Last week’s hottest news item was the historical decision by
the United States Supreme Court to declare the concept of Gay Marriage
constitutional. In that decision, the nine justices who make up the Supreme
Court declared that homosexual people were legally allowed to wed and to live
in holy matrimony.
As expected, the decision provoked intense feelings on both
sides of the debate. The liberals celebrated this as a victory of constitutional
liberation. The religious right claimed this was a sign that God’s wrath was
about to descend on earth. The extremely religious in America even went as far
as to leave Tweet in cyberspace declaring that they would immigrate to Australia,
while the more liberal parts of Australia was aghast that such “hateful” people
were about to descend upon them.
Here in Singapore, we tried to ignore the issue and to
follow the Prime Minister’s advice that for now, “legal ambiguity is best.” The
official stance is that Singapore remains too conservative a society to grant
the homosexuals such freedoms but we’ll wait and see how things turn out.
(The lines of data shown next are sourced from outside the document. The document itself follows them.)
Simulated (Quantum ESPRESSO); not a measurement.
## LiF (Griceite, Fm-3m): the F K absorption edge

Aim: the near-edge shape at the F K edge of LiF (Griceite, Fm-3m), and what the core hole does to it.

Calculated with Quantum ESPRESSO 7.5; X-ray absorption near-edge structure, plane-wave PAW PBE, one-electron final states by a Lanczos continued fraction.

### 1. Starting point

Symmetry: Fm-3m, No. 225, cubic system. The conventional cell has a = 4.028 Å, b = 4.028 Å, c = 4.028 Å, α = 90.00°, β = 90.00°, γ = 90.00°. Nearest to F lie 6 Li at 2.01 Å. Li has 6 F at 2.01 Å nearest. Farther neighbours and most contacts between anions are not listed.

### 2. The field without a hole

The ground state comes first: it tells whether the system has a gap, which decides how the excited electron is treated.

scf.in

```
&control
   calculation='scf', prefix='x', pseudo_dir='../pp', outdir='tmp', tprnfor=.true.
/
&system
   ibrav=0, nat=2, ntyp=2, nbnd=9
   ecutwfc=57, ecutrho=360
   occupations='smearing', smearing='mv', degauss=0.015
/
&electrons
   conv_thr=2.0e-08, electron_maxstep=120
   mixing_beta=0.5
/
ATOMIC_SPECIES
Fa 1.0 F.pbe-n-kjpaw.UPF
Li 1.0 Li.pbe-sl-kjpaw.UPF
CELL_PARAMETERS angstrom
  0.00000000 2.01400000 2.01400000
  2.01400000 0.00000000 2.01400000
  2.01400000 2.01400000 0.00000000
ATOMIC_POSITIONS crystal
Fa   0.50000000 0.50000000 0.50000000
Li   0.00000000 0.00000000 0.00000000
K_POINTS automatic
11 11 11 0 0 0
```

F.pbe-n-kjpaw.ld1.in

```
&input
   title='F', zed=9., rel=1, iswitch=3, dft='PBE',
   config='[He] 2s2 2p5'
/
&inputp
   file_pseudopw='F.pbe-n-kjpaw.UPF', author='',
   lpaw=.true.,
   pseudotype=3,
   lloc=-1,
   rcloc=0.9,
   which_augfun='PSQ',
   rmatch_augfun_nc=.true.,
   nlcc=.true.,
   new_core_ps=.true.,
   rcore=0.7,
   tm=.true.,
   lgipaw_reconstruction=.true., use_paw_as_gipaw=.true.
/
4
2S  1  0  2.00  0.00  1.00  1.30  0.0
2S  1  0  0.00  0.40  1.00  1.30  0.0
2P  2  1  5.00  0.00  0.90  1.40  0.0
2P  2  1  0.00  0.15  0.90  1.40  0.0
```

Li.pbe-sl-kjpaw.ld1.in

Personally, I don’t see how secular societies can deny
homosexuals the right to marry. One doesn’t need to be a “Champion” of Gay
causes to see that there is no rational or legally defensible argument against
allowing members of the “LGBT” community to tie the knot.
Ironically, the person who best makes the case for
homosexual marriage is Professor Thio Li-Ann, Singapore’s most famous “homophobe.”
In her 2007 speech in Singapore’s Parliament, Professor Thio declared that, “Homosexuals
are not entitled to special rights, they are only entitled to the rights that
the rest of us enjoy.”
Let’s think about this, every heterosexual has the right to
sign a piece of paper and in many cases, go through a ceremony to tell the
world that they want to spend the rest of their lives with a particular person.
Now, if this is an “ordinary” right for heterosexual people,
why should it be any different for homosexual people? If you strip marriage
down to its basics, you’d realise that what the homosexual community is asking
for is merely the right to legally live with a single person for the rest of
their lives.
In her 2007 speech, Professor Thio went on to cement the
case for “Gay Marriage” when she declared that homosexuals tended to be more
promiscuous than heterosexuals.
Professor Thio’s comments are probably a sweeping generalization
about the homosexual community (there are at the time of writing no statistics
to prove the point), but she has a point. If homosexuals, as Professor Thio
says, more likely to promiscuous than heterosexuals and therefore more likely
to endanger public health, isn’t the obvious course of action to encourage
homosexuals to be less promiscuous?
The record of “marriage” as an institution is not good when
it comes to keeping people sexually loyal to each other. However, it is currently
the only institution that human societies have that encourages sexual fidelity.
So, what is stopping us from expanding this institution to encourage greater
sexual fidelity?
Then there are the economic benefits of “Gay Marriage.”
Heterosexual marriages are big enough business and if we were able to throw in
the homosexual variety, think of how many more times we can expand the
industry?
Saying that we should ban something just because it is “not
natural” or that “people disapprove” is short sighted. When you think of the
social and economic benefits that allowing gay marriages would bring, there’s n
reason why we shouldn’t have it around.